UrbanAnalyst / dodgr

Distances on Directed Graphs in R
https://urbananalyst.github.io/dodgr/
127 stars 16 forks source link

extract paths #12

Closed mpadge closed 6 years ago

mpadge commented 7 years ago

So that output of dodgr can be used directly in osmprob. cc @karpfen

Robinlovelace commented 6 years ago

dodgr_agregate could be a good name for this.

Robinlovelace commented 6 years ago

@richardellison this could be how we do overline quicker.

Robinlovelace commented 6 years ago

Here's a tiny use case that could be useful for testing:

library(dodgr)
library(stplanr)
#> Loading required package: sp
sl <- routes_fast_sf[2:4, ]
rnet1 <- overline(sl = sl, attrib = "length")
rnet2 <- overline(sl = sl, attrib = "length", buff_dist = 1)
par(mfrow = c(1, 3))
plot(rnet1, lwd = rnet1$length/mean(rnet1$length))
plot(rnet2, lwd = rnet2$length/mean(rnet2$length))
sl$highway <- "highway"

mpadge commented 6 years ago

Note that aggregating flows along paths will require re-instating some of the code now deleted as part of #4

Robinlovelace commented 6 years ago

Great stuff. Note that the answer should be pretty objective as it relies on attribute data that already exists per line. I was expecting sf::st_overlaps() or similar to work. Note that @richardellison is also looking this I believe - suggest we go with whatever is faster to emerge and run!

mpadge commented 6 years ago

one thing occurred to me: i bet that trips made closer to the centres of cities are shorter than those made further out (because trip length should correlate with density of everything). This can't be implemented in any current way to aggregate trips, but i could probably easily do it in dodgr so that the distance decay functions depend themselves on distance from centre. That would be a whole min-research project, and likely a good paper, in its own right. I've got all the data needed for a 7-city comparison via the bikedata package. Thoughts @Robinlovelace?
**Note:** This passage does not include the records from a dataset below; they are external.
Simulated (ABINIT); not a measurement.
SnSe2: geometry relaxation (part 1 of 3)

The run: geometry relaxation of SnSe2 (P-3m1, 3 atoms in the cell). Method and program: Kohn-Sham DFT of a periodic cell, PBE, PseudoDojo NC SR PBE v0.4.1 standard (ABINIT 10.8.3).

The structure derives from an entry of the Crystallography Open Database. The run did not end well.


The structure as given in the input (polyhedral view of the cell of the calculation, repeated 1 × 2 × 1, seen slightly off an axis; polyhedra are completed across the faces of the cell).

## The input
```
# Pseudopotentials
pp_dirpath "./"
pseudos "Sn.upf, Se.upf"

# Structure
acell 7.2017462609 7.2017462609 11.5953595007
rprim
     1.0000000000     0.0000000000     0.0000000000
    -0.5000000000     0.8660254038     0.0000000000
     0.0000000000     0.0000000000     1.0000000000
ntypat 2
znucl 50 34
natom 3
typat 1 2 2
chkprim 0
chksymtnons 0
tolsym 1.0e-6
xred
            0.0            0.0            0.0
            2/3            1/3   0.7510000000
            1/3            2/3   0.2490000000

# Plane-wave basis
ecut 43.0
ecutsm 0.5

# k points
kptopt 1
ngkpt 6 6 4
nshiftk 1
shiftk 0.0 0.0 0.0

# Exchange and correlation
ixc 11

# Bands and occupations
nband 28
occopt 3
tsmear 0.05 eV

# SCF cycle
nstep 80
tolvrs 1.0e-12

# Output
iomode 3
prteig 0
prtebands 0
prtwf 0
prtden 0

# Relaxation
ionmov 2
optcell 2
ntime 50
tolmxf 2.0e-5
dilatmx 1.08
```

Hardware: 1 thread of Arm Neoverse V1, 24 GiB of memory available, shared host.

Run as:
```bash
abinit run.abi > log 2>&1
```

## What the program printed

Robinlovelace commented 6 years ago

Yes I think the idea of distance decay curves varying by location has legs (and wheel) and would be a worthy topic of a paper. One thing you should note about the logistic polynomial curve we used on the pct is that it's the % of people who travel (or p of a single person who makes that trip) that can be expected to go by bike. This is different from the distance decay of people making that trip at all.

Very good basis for a paper in any case.

On a different but related note. I keep going on about ecological models providing a solid basis for modelling human behaviour patters - check this out:

Paradis, E., Baillie, S.R., Sutherland, W.J., 2002. Modeling large-scale dispersal distances. Ecological Modelling 151, 279–292.

mpadge commented 6 years ago

One of my fundamental refs: Nekola & McGill Ecography (2014) 37:309-320 "Scale dependency in the functional form of the distance decay relationship"

If you read between the lines, most of it applies pretty directly to human behaviour as well

Robinlovelace commented 6 years ago

The problem is with cycling mode choice it turns out distance is not a very powerful predictor in most settings - people will happily cycle 5km when conditions are right but not 3km when they are shoddy. But that can all by modelled and is what @mem48 and I are looking at in CyIPT>

mpadge commented 6 years ago

This is all now implemented. @Robinlovelace @richardellison check out the new functionality from the example of dodgr_flows():

graph <- weight_streetnet (hampi)
from <- sample (graph$from_id, size = 10)
to <- sample (graph$to_id, size = 5)
to <- to [!to %in% from]
flows <- matrix (10 * runif (length (from) * length (to)), nrow = length (from))                                           
graph <- dodgr_flows (graph, from = from, to = to, flows = flows)

The dodgr_flows() function adds an additional column of "flow" to graph, containing aggregate flows specified by the pairwise flows matrix, and routed along all shortest paths between each pair of points.

There's also a dodgr_paths() function to return explicit shortest paths, if that's useful for you stplanr guys.

TODO

  1. This currently requires routing through a full graph to get explicit flows on every segment. I just need to add an edge map to allow dodgr_flows() to run on a contracted graph, and then map those flows on contracted edges back onto the edges in the original, full graph.
  2. Construct a benchmark against stplanr::sum_network_links() -- dodgr_flows() will be much faster, the question is how much?

Issue to stay open until those two tasks are done

Robinlovelace commented 6 years ago

Sounds good, will test asap.

Robinlovelace commented 6 years ago

Tested this on the Bristol data with @mem48 and think we've the beginnings of a PR to demonstrate it. Struggling to find out how to get a geometry column on the result so it can be plotted on the map - but can see that should be easy to do... What's the logical next step from here?

dodgr_dists(graph = net, )
from <- sample (net$from_id, size = 10)
to <- sample (net$to_id, size = 5)
to <- to [!to %in% from]
flows <- matrix (10 * runif (length (from) * length (to)), nrow = length (from))                                           
graph <- dodgr_flows (net, from = from, to = to, flows = flows)
dodgr_paths(graph = net, from = 1, to = 20)
Robinlovelace commented 6 years ago

We get all zeros in the flow - intended?

summary(graph$flow)
   Min. 1st Qu.  Median    Mean 3rd Qu.    Max. 
      0       0       0       0       0       0 
mpadge commented 6 years ago

nah, it shouldn't give zeros, and it works when i test it. The comparisons with stplanr are really interesting. The first naive comparison:

extract a network

Just a random street network of modest size, and a set of 10 random routing points for aggregating flows. The latter are cast to long form for stplanr, but stay in square matrix form for dodgr.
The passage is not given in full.